I also question whether the current witch-hunt about "child pornography" is entirely constructive. Of course anything which involves harming children in the making of it should be a crime. But Japanese style manga cartoons, or realistic CGI imagery - however disgusting it might seem to non-paedophiles - should probably be available to help them deal with their sexuality in a way that does not harm children.

This is a subject it would be much easier not to write about. Anything one does write can be misinterpreted. I am not sure, however, that the tone of the present debate is likely to lead to our children being safer. Surely that - not the expression of our revulsion - is the real issue?

Is Megan's Law a vigilantes' charter? - Law - Times Online

6 comments:

Anonymous said...

You omit to discuss the issue of gradations.

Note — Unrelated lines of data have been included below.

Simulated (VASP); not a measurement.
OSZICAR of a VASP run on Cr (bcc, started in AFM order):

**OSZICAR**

Not everyone on the register is someone who has actually sexually assaulted a child. Recall that Pete Townshend is now on the register (I think). Many men accused of a minor offence might choose to go on the register rather than go through the courts if this choice was made to them. This opens the possibility that some people on the register are likely to be innocent.

Against this, I go along with your anecdotal view of how society dealt with the subject in days gone by. The community kept a watch on the "dirty old man" and that did the job. Today by contrast, communities have broken down and such a solution seems to be beyond reach. But this change has also impacted the paedophile who is now able to socialise with others like himself. In the "old days" one lonely "dirty old man" would be an island in a sea of disapproval - not any more. It isn't a stretch to assume that being in contact with others who share this sexual desire will tend to encourage them all.

By extension I would not assume as quickly as you have that the presence of pornography acts to satiate such a desire - in the company of people who do not disapprove, it may act as a stimulant.

Anonymous said...

I take a rather simplistic view.

As things are now, innocent children are at risk. As things should be under a Megan's law regime, adults, most of whom would be paedophiles and perverts not in control of their urges, would be at risk instead. (From vigilantes.)

This redistribution of risk is surely to be preferred. Society could then debate measures to protect peadophiles at its leisure. Sure there would be some failures and the occassional paedophile will be attacked and even murdered, but if they can't live with the consequencies of their actions, then they shouldn't commit the crimes.

Tom Paine said...

John East, if the problem were quite as binary as that, I would agree. But the children will be at risk anyway. There is no perfect world.

Some of the people punished by vigilantes would be innocent - remember the paediatrician targetted by the mob after the News of the World started the first British "Megan's Law" scare? Others would be paedophiles who have, after punishment or treatment, brought their urges under control.

As I made clear in my post, I think the issue here is striking a fair balance between the right to know and the right to privacy. The fact that the subject matter is so emotive (we are all programmed by nature to protect little children, and those who would harm them are abhorrent to us) makes it difficult to be rational.

Usually, the more difficult it is to be rational, the more important it is to try.

Anonymous said...

Tom, Just because I take a simplistic view does not mean I see it as a simplistic problem. I'm not claiming that children would be removed from risk, just that some of the risk would be transferred to the convicted criminals.

I have a friend, a schizophrenic in his 50’s who lives alone on a housing estate. He is already perceived by his neighbours as “not one of us”, and has been singled out by some of the locals for bullying in the past. In the event of a paedophile incident it’s the many thousands of innocent people like him who currently come in for unwarranted attention. A Megan’s law would at least put these people out of the frame.

I’ve nothing against a right to privacy, but only in cases where the loss of privacy harms the individual concerned with no resulting benefit to society. I've never understood why convicts have a right to keep their history private, particularly peadophiles who many consider to be one of the most difficult criminal groups to rehabilitate. Furthermore, if they haven’t changed their names, the original press reports of their convictions have already put the details into the public domain anyway.
Where we might be on more common ground is being anti-vigilante, and I agree tackling this is difficult, but as this is the basis of the argument against a Megan's law, this is where I would look for the solution.

Anonymous said...

Did you get my post to this thread on 02/07/06?

Tom Paine said...

As you see John, I did. Sorry. For some reason I didn't get the usual Blogger email notifying me of a comment to moderate.